Tonya Johnson trying to remove a swastika that was spray-painted on a headstone at Sunset Hill Memorial Estates cemetery in Glen Carbon, Ill. More than 200 headstones and monuments were similarly vandalized. Credit: Laurie Skrivan/St. Louis Post-Dispatch
5/27/2018 - Every year, for about the last three decades, residents of Glen Carbon on the western edge of Illinois have been able to spend their Memorial Day honoring the fallen at Sunset Hill Memorial Estates cemetery, where more than 1,400 veterans are buried.
For the community of about 13,000, the annual celebration is a significant undertaking: There is a balloon release, wounded warriors speak and the cemetery displays hundreds of flags.
On Saturday, groundskeepers made a shocking discovery: More than 200 monuments and headstones had been vandalized, each spray-painted with a swastika.

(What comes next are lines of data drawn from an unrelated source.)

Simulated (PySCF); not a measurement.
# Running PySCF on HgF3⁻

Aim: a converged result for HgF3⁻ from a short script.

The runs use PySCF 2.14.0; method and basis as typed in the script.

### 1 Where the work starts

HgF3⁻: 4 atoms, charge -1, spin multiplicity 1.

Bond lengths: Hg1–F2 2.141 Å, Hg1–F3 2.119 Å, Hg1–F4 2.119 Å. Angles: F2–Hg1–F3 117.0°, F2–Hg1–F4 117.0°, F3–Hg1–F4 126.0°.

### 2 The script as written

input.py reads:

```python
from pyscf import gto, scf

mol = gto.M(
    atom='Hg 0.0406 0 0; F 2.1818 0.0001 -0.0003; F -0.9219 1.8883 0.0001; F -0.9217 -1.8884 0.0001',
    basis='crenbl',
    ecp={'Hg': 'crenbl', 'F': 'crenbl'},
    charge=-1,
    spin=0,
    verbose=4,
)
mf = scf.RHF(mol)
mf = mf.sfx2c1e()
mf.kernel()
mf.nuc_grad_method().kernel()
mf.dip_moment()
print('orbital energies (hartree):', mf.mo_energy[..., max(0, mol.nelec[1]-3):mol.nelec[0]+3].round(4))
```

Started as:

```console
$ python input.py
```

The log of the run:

Officials said volunteers swarmed the cemetery and quickly got to work scrubbing. Restaurants and businesses donated food and products, and people showed up asking what they could do to help.
As of late Sunday afternoon, officials said there were still a few headstones in need of touching up but that they would be ready by Monday.
“How do you take something like this and make it positive?” asked Jeanne Brunette, the manager of the cemetery. “You can’t all the way, but you can sure find out what our community is about.”
Ms. Brunette called the episode “devastating,” adding, after a pause: “I don’t even know how to describe it to you. There’s just tears and disillusionment and disappointment.”
What followed, she said, was an “outpouring of love.”
More than 26,000 people are buried at the cemetery, which is nondenominational. Ms. Brunette said the vandal did not appear to target any specific headstones.
The authorities said they arrested a 34-year-old Glen Carbon man in connection with the vandalism at the cemetery as well as swastikas spray-painted on houses in a subdivision in a neighboring community.
Jay A. Keeven, the police chief in nearby Edwardsville, Ill., which is investigating the vandalism of the homes, said he did not believe that the man had timed his crime to fall over Memorial Day weekend.
“I think this individual made a poor choice,” he said, adding that the man was someone the police were familiar with. He said he could not elaborate and would not identify the man until he was formally charged on Tuesday.
The authorities said the man was expected to face charges such as institutional vandalism and criminal defacement of property over $500, a felony. Lt. Wayne White of the Glen Carbon police said he expected prosecutors to also file hate crime charges.
“The fact that he did this on Memorial Day weekend is inexcusable and disgusting behavior that we’re not going to tolerate,” Lieutenant White said.
The authorities said the man was arrested Saturday afternoon after the police posted a video of someone leaving the subdivision that was vandalized.